Pope’s Filipino host is a humble, rising church star – Washington Post

Posted: Wednesday, January 14, 2015

MANILA, Philippines — Pope Francis will be welcomed in this Catholic heartland on Thursday by a Filipino cardinal who might one day succeed him: a boyish-looking priest who rode the bus as a bishop and has impressed many with his intellect, humble life and compassion for the poor.

Cardinal Luis Antonio Tagle sings on stage, preaches on TV and is on Facebook to spread the church’s message. His down-to-earth demeanor, poignant homilies and accessibility to the masses reflect many of the same qualities that have enabled Francis to dazzle the world.

Those traits and his keen knowledge of theology helped the 57-year-old archbishop of Manila nurture the faith amid a tide of secularism, competition from other faiths, clergy sex abuse scandals and other crises that have rocked the Catholic world. He has emerged as Asia’s most prominent Catholic leader.

When Tagle’s name was mentioned in Vatican circles as among the possible successors to Pope Benedict XVI two years ago, even the remote prospect of a Filipino pope electrified many in the heavily Catholic Philippines and turned him into a celebrity.

“He became the darling of the masses,” said Cynthia Campos of the Catholic group Couples for Christ.

“He has this personal touch, presence or aura that allows him to connect with the young and the elderly, the rich and the poor,” Campos said, adding she could not help comparing Tagle with Francis, whom she met last year in the Vatican during a synod of cardinals, bishops and lay workers.

Rita Asibar, a 53-year-old who lives with her three children in a Manila garbage dump, said she prays that Tagle will become pope someday.

“That’ll be good for all of us,” Asibar said. “Our prayers can easily reach God.”

The churchman who last drew such deep admiration among Filipino Catholics was Cardinal Jaime Sin, who died in 2005. An influential spiritual leader and moral compass, Sin helped rally multitudes in the massive “people power” revolts that ousted two presidents, including dictator Ferdinand Marcos in 1986.
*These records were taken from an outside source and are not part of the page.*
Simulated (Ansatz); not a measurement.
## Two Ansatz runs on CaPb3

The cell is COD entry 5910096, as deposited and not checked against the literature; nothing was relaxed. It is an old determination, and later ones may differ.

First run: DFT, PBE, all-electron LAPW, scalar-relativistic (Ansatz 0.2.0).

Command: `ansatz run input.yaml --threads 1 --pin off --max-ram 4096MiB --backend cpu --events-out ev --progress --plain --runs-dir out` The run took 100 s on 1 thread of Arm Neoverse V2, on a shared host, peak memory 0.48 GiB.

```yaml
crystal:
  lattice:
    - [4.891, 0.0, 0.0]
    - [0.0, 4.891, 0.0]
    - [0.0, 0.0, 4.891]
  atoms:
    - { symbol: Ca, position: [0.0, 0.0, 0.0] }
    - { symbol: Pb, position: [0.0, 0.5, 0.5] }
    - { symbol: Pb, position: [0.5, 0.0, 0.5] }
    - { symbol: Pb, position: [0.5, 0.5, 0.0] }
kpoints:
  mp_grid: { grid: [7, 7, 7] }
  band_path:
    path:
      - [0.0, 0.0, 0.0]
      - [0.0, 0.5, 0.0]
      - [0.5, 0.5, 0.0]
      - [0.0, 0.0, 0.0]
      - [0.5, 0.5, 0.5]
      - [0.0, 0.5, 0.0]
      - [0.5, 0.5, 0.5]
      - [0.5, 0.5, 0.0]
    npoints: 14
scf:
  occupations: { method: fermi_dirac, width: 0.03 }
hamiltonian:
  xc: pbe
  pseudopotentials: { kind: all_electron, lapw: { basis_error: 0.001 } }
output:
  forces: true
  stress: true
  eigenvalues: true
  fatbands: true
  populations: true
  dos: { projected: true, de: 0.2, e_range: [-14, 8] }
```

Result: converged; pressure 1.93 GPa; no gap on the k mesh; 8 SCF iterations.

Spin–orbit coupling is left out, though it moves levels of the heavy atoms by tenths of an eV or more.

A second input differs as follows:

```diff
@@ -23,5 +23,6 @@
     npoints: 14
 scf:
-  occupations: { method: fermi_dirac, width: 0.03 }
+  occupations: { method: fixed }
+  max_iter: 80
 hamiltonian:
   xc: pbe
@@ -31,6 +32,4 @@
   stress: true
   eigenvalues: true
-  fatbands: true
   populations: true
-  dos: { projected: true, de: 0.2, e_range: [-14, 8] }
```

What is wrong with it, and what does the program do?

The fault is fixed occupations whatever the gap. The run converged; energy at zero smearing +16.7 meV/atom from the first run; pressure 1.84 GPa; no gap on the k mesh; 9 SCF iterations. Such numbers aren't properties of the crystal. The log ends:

Sin’s death left a vacuum in the church saddled with the task of shepherding Catholics in a country plagued by poverty, divisions, crimes and long-raging Muslim and Marxist insurgencies. Unlike Sin, Tagle was not propelled by extraordinary political events; people who know him say he slowly carved a reputation for simple, day-to-day acts that defined him as a man of deep faith and compassion.

Even as a bishop, Tagle did not own a car. He took buses or popular working-class minibuses known as “jeepneys” to church and elsewhere. He ate with workers and sang for church charities, impressing many with his baritone.

“He told me that from time to time, he would go to the slums and eat and exchange stories with the residents there,” Campos said. She added that the cardinal maintains Twitter and Facebook accounts to stay in touch with large numbers of tech-savvy Filipinos.

Both Benedict and Francis placed high hopes on Tagle. Benedict appointed him archbishop of Manila in 2011 and made him a cardinal in 2012. Francis followed up with a vote of confidence by naming him one of three presidents of the cornerstone of his papacy so far, the Synod on the Family, a two-year church study on providing better pastoral care for families.

Tagle has impressed with his call for the church to be more humble, to listen to ordinary Catholics and to look out for the poor and suffering.

He has voiced particular concern over the plight of Filipinos who must go abroad to find work to earn enough money to support their families back home. Such marriages, he says, can fail because of love and not hatred.

At the same time, Tagle has not shied from defending core church doctrine on contraception, helping lead the Philippine church’s opposition to a reproductive health legislation backed by President Benigno Aquino III. Congress, dominated by Aquino’s allies, passed the legislation in 2012.

Tagle’s appointment as Manila archbishop was initially met with surprise, given his participation in a controversial, progressive written history of the Second Vatican Council, the ground-breaking 1962-65 meetings that ushered the Catholic Church into the modern world.

Benedict spent the better part of the past quarter-century insisting that Vatican II was not a break with church tradition but rather a continuation, whereas the so-called Bologna school which produced the multi-volume Vatican II history viewed it much more as a rupture from the past.

Tagle was a young theologian when he wrote a key chapter in the series in 1999. He studied at the Catholic University of America under the American editor of the series, Father Joseph Komonchak.

Francis’ visit to the Philippines, with the theme “mercy and compassion,” comes after a difficult period of armed conflict and natural disasters, including Typhoon Haiyan, which leveled entire villages and left thousands of people dead and missing in November 2013 in central Leyte province, where the pope will spend a day to console survivors.

Campos said the combined presence of Francis and Tagle during the pope’s trip will be a doubly reassuring sight.

While all the attention could help their evangelical work, the two church leaders apparently don’t relish the attention heaped on them.

“He doesn’t want his humility extolled,” Tagle’s spokeswoman Peachy Yamsuan said.

Tagle said as much for the pope. After meeting Francis in November to discuss the Philippine trip, Tagle said the pope told him people were “creating their own Pope Francis.”

“Who creates those stories? Who creates those legends?” Tagle quoted Francis as saying. “… Don’t focus on me. Focus on Jesus.”